December 11-17, 2003
theater
Along with "Chekhov Mania" and a children’s show, ’Twas the Night Before Christmas and Glenn Russell’s Mistero Buffo, the Triangle offers a third holiday show, the nasty twin monologues by David Sedaris. These are very funny, mean-spirited and bizarre pieces, but this production misses the tone by a mile.
In the first, a man (Tony Hamilton) tells us about working as an elf at Santaland at Macy's in New York. This vicious indictment of miserable children, their awful parents and the whole horror of the holiday season becomes a squishy, pathos-filled narrative in Hamilton's ultra-gay, uptalking, smiley-face delivery.
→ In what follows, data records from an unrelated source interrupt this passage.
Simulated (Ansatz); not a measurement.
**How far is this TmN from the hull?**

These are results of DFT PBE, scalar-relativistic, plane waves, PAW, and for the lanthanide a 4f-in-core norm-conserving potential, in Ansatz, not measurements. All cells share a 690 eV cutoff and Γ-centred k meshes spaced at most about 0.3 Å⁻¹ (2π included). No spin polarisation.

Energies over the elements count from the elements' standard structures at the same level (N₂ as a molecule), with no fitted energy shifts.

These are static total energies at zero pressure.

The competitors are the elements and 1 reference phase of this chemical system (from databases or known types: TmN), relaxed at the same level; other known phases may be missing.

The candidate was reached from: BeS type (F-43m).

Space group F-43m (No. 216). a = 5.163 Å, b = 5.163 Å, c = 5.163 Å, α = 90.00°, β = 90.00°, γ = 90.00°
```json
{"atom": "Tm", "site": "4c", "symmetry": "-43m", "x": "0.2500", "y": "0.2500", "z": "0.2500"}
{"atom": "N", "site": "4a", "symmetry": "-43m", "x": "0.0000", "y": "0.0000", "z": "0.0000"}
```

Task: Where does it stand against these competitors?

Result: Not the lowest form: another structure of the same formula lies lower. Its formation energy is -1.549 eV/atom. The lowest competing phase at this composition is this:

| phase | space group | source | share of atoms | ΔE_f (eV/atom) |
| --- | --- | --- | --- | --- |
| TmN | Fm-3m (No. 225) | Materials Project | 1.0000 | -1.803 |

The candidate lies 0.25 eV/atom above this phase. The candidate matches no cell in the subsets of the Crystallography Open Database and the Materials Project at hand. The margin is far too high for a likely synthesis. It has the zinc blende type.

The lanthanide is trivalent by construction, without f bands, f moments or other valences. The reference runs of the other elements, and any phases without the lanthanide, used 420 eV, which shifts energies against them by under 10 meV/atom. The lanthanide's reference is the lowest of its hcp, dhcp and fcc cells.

In the second, a woman (Tina Brock) tells us all the news of the Dunbar family's past year, as though she were a talking Christmas letter. An upsetting year by any standard (newly discovered daughter who is a Vietnamese hooker, crack-baby grandchild killed in the clothes washer), the delivery should be prissy-sweet and small-town righteous (with a whiff of the sociopath) in shocking contrast to the violent content, but once again the production mistakes the tone and gives us instead a woman who seems merely ordinary and unpleasant (not to mention that her table full of craft supplies remains frustratingly unused).
Not much holiday cheer here.
SANTALAND DIARIES and SEASON’S GREETINGS
Through Dec. 27, Random Acts of Theater at the Triangle, 1220 N. Lawrence St., 215-763-0110.